After starting the season expecting to fight Mercedes for the title, Ferrari has failed to win a race this year whereas Red Bull claimed its first victory with Honda in Austria.
Red Bull then showed greater pace than Ferrari in the British Grand Prix, at a circuit it has traditionally struggled in the V6 turbo-hybrid engine era.
Binotto said of Red Bull: “They certainly improved, and if you look at the last two races, as a matter of fact they won in Austria and have been very competitive [in Britain]. I think our packages are very close and I think that the last few races have shown it.
“Are they the second, are we the second? I think we are very close. This is giving us a further boost because we know we need to improve and we need to be capable of fighting for the first position at each single race where is the circuit.
“It has not been the case [in Britain] no doubt, and from that perspective it has been disappointing.
“After qualifying we were expecting a better result, but the pace was not good enough and I think there is still a lot to improve.”
Ferrari still holds a decent lead in the battle for second in the constructors’ championship, 52 points clear of Red Bull, but it is 164 points behind the title-leading Mercedes team.
Despite claiming pole position in three races this season Ferrari has failed to translate its rare Saturday advantages into victory.
Charles Leclerc has been its lone pole contender over the three previous grands prix, because various problems have conspired to hurt Sebastian Vettel’s qualifying form.
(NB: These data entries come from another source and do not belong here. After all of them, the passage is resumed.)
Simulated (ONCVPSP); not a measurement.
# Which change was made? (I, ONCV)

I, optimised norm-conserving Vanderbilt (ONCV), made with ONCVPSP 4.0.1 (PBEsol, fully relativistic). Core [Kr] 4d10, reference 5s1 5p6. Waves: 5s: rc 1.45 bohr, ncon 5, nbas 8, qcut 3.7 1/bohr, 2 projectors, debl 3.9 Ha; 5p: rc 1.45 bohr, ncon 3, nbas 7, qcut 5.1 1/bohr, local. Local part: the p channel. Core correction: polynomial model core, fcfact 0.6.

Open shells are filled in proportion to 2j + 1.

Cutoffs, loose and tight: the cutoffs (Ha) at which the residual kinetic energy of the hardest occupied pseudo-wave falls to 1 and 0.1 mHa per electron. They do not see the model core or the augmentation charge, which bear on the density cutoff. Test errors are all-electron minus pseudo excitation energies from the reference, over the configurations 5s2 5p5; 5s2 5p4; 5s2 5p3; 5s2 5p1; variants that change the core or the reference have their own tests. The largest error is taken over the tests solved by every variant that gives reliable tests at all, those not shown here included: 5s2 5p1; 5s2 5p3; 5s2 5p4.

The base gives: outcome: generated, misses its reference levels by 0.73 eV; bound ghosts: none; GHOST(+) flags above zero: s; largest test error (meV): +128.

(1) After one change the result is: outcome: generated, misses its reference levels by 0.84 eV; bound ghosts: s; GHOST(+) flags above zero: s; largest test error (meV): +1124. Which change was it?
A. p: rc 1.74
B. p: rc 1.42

Vettel has not started higher than sixth over the last three grands prix and at Silverstone, he admitted: “The car felt a lot better in the race and obviously we didn’t change the car, you’re not allowed to do that.
“I just couldn’t extract the performance from the car [in qualifying] whereas [in the race] it kind of came naturally and was a no-brainer. I had more confidence in the tyres and in the car overall.”